In view of the above discussion on the status quo of recommendation model research, this paper proposes a hybrid recommendation model based on deep emotion analysis of user reviews and cooperative fusion of multi-source recommendation views, named DMHR. The process of DMHR hybrid recommendation model is as follow: firstly, The perspective pre-filtering method [33] is used to achieve a comprehensive measure of the user’s emotional tendency and the original rating level, and provides a more accurate comprehensive scoring data reflecting the user’s real interest preference for the post-based collaborative filtering recommendation model. Simultaneously, the text information of the content description of the post is mined, and the neural network method is used to represent it as a distributed paragraph vector, realizing the similarity calculation of the content of the post, and then a recommendation model based on the content of the post is constructed. Secondly, the cooperative training strategy is used to achieve the fusion of two recommended views, adding a data selection strategy based on confidence estimation and cluster analysis in collaborative training, and eliminating the data distribution deviation added to the training data pool in the iterative training. Finally, On this basis, the initial recommendation results are filtered and sorted by using the scoring matrix and the similarity of posts output from the collaborative training model, and the final recommendation results are obtained. The deviation of the user’s original score from the user’s real interest preference is corrected by mining the emotional tendency of user’s reviews for the next recommendation. The hybrid recommendation model system framework is shown in Fig. 1.

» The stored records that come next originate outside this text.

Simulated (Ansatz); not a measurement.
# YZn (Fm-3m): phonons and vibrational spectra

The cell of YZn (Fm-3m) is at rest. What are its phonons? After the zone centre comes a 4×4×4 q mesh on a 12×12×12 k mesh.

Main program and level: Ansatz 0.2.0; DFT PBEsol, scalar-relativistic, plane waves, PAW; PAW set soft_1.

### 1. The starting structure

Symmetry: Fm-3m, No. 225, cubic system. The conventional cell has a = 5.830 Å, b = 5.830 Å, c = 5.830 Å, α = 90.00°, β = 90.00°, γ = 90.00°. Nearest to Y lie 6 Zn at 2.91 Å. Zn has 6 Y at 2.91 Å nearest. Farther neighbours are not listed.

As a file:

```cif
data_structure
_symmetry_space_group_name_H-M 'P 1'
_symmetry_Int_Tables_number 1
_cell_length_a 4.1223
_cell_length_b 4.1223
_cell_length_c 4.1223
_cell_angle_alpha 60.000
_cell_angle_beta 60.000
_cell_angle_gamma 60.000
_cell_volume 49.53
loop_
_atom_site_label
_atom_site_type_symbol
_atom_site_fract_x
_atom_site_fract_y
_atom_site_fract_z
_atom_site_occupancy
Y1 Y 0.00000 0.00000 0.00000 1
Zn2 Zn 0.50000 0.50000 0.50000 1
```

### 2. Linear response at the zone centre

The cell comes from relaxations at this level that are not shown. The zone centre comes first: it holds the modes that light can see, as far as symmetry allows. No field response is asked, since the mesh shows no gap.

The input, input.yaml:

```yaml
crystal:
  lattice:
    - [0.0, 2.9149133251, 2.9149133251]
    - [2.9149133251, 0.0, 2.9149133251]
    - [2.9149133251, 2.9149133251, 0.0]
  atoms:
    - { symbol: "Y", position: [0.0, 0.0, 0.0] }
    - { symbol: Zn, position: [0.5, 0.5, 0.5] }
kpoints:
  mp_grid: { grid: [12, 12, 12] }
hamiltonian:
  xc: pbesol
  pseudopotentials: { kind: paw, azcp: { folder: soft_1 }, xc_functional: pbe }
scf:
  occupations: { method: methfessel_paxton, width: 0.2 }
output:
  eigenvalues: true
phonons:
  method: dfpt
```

Emotional analysis of user reviews
Distributed vector representation of user review text
Through statistical analysis of the user review text in the recommendation model, it is found that the presentation form is usually a keyword and a short text. Research shows that these short text messages are usually processed differently from long text. The short text has the characteristics of short length and irregular grammar, which makes traditional natural language processing technology powerless in short text analysis. Early analysis and application of short text mainly rely on enumeration or keyword matching, avoiding the semantic understanding of text, while automatic short text understanding usually relies on additional knowledge. In this paper, we use the keyword representation method based on word vector to solve the dimension disaster of traditional sparse representation and the problem of unable to express semantic information. At the same time, the association attributes between words are also mined, which improves the accuracy of the semantic representation of keywords.
Word2vec is a predictive model for high-efficiency word nesting learning, including two variants of CBOW model and Skip-Gram model [34]. CBOW predicts the probability of occurrence of a central word through words within the window, while Skip-Gram is based on the probability that the word appears within the window of the central word prediction. Its training goal is to find the vector representation of the words useful for predicting the surrounding words in sentences or documents. If for a given sentence, ω1, ω2, …, ωT means the words in the sentence, the objective function g(ω) of Skip-Gram model is to maximize the average logarithmic probability.
$$ \mathrm{g}\left(\upomega \right)=\frac{1}{T}{\sum}_{t=1}^T{\sum}_{-c\le j\le c,j\ne 0\log}\log p\left({\upomega}_{t+j}|{\upomega}_t\right) $$
(3)
In the above formula, c denotes the number of training texts, the larger c is, and the higher the accuracy of the model may be. The Skip-Gram model uses the hierarchical Softmax function to define p(ωt + j| ωt). Hierarchy Softmax uses W words as the binary tree representation of the leaf’s output layer. For each node, the relative probability of its sub-nodes is clearly expressed. Random walk algorithm is used to assign the probability of each word.
Word2vec automatically learns syntactic and semantic information from large-scale unlabeled user reviews, enabling the characterization of keywords in user reviews. The use of Word2vec to vectorize the short text information of user reviews is mainly divided into the following two steps:
(i) According to the collected user review text data, using the Skip-Gram or CBOW training word vector model, each word is expressed as a K-dimensional vector real value;
(ii) For the short text of user reviews, Top-N words are extracted to express the emotion of the text based on word segmentation using TF-IDF and other algorithms, and then K-dimensional vector representation of the extracted Top-N words is found from the word vector model.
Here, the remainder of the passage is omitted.